The Times was rife with skullduggery as it quoted a US State Dept official:
"There are North Korean people there. There’s no question about that.” He said a network run by AQ Khan, the disgraced creator of Pakistan’s nuclear weapons, could be involved.
But why would nuclear material be in Syria? Known to have chemical weapons, was it seeking to bolster its arsenal with something even more deadly?
Alternatively, could it be hiding equipment for North Korea, enabling Kim Jong-il to pretend to be giving up his nuclear programme in exchange for economic aid? Or was the material bound for Iran, as some authorities in America suggest?
Excuse a slight digression: In his book Prisoners, Jeffrey Goldberg ran into AQ Khan while in Pakistan in 1999 just after the "Islamic Bomb" was exploded and Khan made no bones about the ultimate goal of the Muslims with the bomb:
"All the West is an enemy of Islam. The West has been leading a crusade against Muslims for a thousand years. Israel is the leader of the crusade. The West will have Israel use its bomb against the Muslims. The crusades have not ended. The war against our religion has not stopped....[AQ Khan's companion then asked Goldberg "Why do the Americans want to destroy Islam?][p.248]"
The Times article goes on to mention the Syrian's possession of chemical/bio warheads on their long-range Scud missiles [possibly derived from Saddam's cached WMD sent to Syria shortly before the Iraq War?].
Of course, the Middle East would look much different today had not Israel destroyed Osirak in 1981, the French effort through Saddam's nicer half Chiraq to supply a nuke to an enemy of Israel. But the beat goes on:
T
here is no doubt, however, that North Korea is accused of nuclear cooperation with Syria, helped by AQ Khan’s network. John Bolton, who was undersecretary for arms control at the State Department, told the United Nations in 2004 the Pakistani nuclear scientist had “several other” customers besides Iran, Libya and North Korea.

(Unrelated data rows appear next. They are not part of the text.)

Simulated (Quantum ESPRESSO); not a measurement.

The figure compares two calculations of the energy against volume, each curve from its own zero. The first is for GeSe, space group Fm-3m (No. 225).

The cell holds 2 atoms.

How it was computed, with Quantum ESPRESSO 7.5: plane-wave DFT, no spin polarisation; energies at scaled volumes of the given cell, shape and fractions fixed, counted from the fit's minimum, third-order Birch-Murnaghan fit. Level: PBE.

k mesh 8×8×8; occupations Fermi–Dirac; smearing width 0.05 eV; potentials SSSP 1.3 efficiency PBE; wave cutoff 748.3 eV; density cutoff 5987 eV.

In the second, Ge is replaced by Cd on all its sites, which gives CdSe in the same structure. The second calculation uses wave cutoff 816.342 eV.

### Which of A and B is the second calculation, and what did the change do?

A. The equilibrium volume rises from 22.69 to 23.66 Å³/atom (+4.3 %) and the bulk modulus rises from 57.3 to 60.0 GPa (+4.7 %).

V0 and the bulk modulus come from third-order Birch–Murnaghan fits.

After several paragraphs on how broad & secretive the Syrian-DearLeader relationship is, there is evidence that the triangular Syria/Iran/NK network could crumble due to NK's edging toward the Libyan solution of sucking it up and taking the money. But in the end, as the article says, one thing is very clear:
By its actions, Israel showed it is not interested in waiting for diplomacy to work where nuclear weapons are at stake. As a bonus, the Israelis proved they could penetrate the Syrian air defence system, which is stronger than the one protecting Iranian nuclear sites.'
And the bad guys are clearly worried.
This weekend President Mahmoud Ahmadinejad of Iran sent Ali Akbar Mehrabian, his nephew, to Syria to assess the damage. The new “axis of evil” may have lost one of its spokes.
But AQ Khan may have more spokes in his wheel than just the "Axis of Evil."